‘Saturday the 14th’ actually does recover a bit to get funnier, but only about 45 minutes in. It’s painfully average. I wish it were worse. That might help. It should be a spoof, based on the title alone, or at least a complete farce. Instead, it’s a comedy with horror elements, and the creepiest part is how it treats an underage female character. Oof.
Richard Benjamin, our lead, is of fine comedic stock with many of his projects, including his underrated ‘The Money Pit’ as a director. As an actor, he adds very little- we can tell he adores the jokes, but he’s not convincing as the jokester. Severn Darden and Jeffrey Tambor are the real talents, and Darden in particular is worth watching alone for his deadpan pun delivery.

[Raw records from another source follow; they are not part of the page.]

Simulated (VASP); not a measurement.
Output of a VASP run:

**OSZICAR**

The basic story- a family inherits a “cursed” house, which happens to be the target of two vampires. The book they want from inside is opened by accident, which releases evil into the real world, harassing the leads
Wonderful little exchanges like these are littered in the film’s second half:
“We charge by the bat!”
“You don’t look like an exterminator.”
“That’s to fool the bats!”
Written on a window, in the style of a standard slasher warning:
“Soon all ded!”
The puns are the fun part. I began to feel uneasy about the film’s intentions once it became clear the camera was being used to leer at the young Kari Michaelsen. She was 19 during filming, but was clearly playing someone 15-16 at most. An entire drawn-out scene is dedicated to following her around in a towel, in a tub, and cowering from a monster, camera conveniently angled.
Not only does the film take an oddly serious and charged turn during this stretch, the leering camera revealed a creepy side to the filmmaking I wasnt expecting. With ‘Porky’s’, we knew what we were walking into. This was just all sorts of frown-worthy.